Partial output of "curl http://127.0.0.1:9300":

# HELP vector_custom Vector custom values
# TYPE vector_custom gauge
vector_custom{host="dev01.ams",custom_tag="samplerate"} 20 1719601893267
vector_custom{host="dev01.ams",custom_tag="blah"} 4.4 1719601893267

References

No response

Version

vector 0.39.0 (x86_64-unknown-linux-gnu)

jszwedko commented 2 weeks ago

Neat idea, thanks @johnhtodd . Rather than modifying internal_metrics, we could consider also introducing a new source like static_metrics. Maybe the config would look something like:

sources:
  my_source_id:
    type: static_metrics
    interval_secs: 2
    metrics:
       - name: custom
         value: "${VECTORPOPSAMPLERATE}"
         tags:
           custom_tag: samplerate
       - name: custom
         value: 4.4
         tags:
           custom_tag: blah

I think this would result in better separation of concerns. I'm curious what you think of this UX though.

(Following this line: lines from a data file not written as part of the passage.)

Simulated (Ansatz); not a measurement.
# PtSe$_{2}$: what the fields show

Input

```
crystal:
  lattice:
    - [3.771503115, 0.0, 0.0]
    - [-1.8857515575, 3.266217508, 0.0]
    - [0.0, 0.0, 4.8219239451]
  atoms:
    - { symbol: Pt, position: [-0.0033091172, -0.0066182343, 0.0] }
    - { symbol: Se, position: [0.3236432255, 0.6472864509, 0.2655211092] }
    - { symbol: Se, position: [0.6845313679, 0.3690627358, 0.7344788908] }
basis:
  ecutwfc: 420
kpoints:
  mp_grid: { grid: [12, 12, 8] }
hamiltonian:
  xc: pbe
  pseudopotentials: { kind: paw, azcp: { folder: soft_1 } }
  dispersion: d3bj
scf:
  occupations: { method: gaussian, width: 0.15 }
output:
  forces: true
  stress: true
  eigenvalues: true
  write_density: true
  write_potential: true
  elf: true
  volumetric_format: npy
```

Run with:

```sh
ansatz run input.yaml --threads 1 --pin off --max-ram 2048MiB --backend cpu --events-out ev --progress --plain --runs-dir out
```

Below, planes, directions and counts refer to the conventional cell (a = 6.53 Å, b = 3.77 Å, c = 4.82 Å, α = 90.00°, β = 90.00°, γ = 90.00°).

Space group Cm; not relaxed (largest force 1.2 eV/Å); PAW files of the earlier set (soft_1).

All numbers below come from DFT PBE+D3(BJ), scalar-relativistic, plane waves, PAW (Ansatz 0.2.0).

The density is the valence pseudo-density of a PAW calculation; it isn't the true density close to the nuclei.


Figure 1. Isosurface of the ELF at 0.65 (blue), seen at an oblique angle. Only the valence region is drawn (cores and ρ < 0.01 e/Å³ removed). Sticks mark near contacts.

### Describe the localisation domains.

johnhtodd commented 2 weeks ago

I have no objection to that method - I'm ambivalent about structure of configuration as long as I can figure out how I need to write the syntax.

What does the "interval_secs" do in the example you provide?

Upon consideration of my initial suggestion, I have an update. It may be useful for tag names to be both dynamic (able to be specified with variables themselves) and also to have a possibility of multiple tags in a metric. Perhaps the first part of that request is sort-of handled automatically by Vector's ability to expand configurations with variable names. The second part, multiple tags, seems to just be writing the method to be iterative instead of a singleton.

jszwedko commented 2 weeks ago

What does the "interval_secs" do in the example you provide?

This would be the interval in which the metric is emitted.

I realized my example wasn't quite right. I edited it in-place, but I think it'd be more like:

sources:
  my_source_id:
    type: static_metrics
    interval_secs: 2
    metrics:
       - name: custom
         value: "${VECTORPOPSAMPLERATE}"
         tags:
           custom_tag: samplerate
       - name: custom
         value: 4.4
         tags:
           custom_tag: blah

(the difference is I forgot value and the tags were incorrect)

I think this would support having multiple tags. Yes, I believe the first part could be handled via environment variable interpolation like:

tags:
  "${FOO}": "${BAR}"